Copy and paste. It's the only way to be sure.
If you're referring to the definition of "damage" not being wide enough, I think it is. It's grouped with "death" and "injury", so it refers to harm to a person, and it is expanded to embrace anything "of whatsoever nature" which should be broad enough to include fly-by spoodgings.
At least, that's how I'd argue it.
OK.
"CO shall not be liable for any death, injury, delay, loss or other damage of whatsoever nature (hereafter referred to collectively as “damage”) arising out of or in connection with carriage or other services performed by CO, unless such damage is proven to have been caused by the sole negligence or willful misconduct of CO and there has been no contributory negligence on the part of the Passenger."

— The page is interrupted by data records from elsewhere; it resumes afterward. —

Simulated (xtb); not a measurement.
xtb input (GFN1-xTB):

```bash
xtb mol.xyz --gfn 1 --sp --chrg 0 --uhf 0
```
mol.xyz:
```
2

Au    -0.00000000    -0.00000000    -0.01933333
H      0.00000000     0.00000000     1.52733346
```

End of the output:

First, this just refers to the language: Any injuries here would be caused by the sole negligence of the airline (the masturbator was not negligent, but rather an intentional tortfeasor, and thus his acts are not and cannot be covered by this language*). There was no contributory negligence on the part of the Passenger, she was innocently sleeping.
That doesn't even get into what kinds of liability the law allows a party to waive. For instance, you might walk into a bar that as a posted policy of "not responsible for the acts of non-employees", but if two random guys drag you into the corner a beat you into a pulp as the proprietor does nothing, the bar owner is not automatically shielded by the disclaimer.
*This is purely and simply torturing plain english, which is surprisingly effective. Note that it doesn't say the injury was
solely caused by the airline's negligence. Rather, it applies to when the airline is the only negligent party. One could easily argue that based on the construction of the sentence "sole" modifies "negligence" and not "caused." Again, these waivers are of dubious quality to begin with.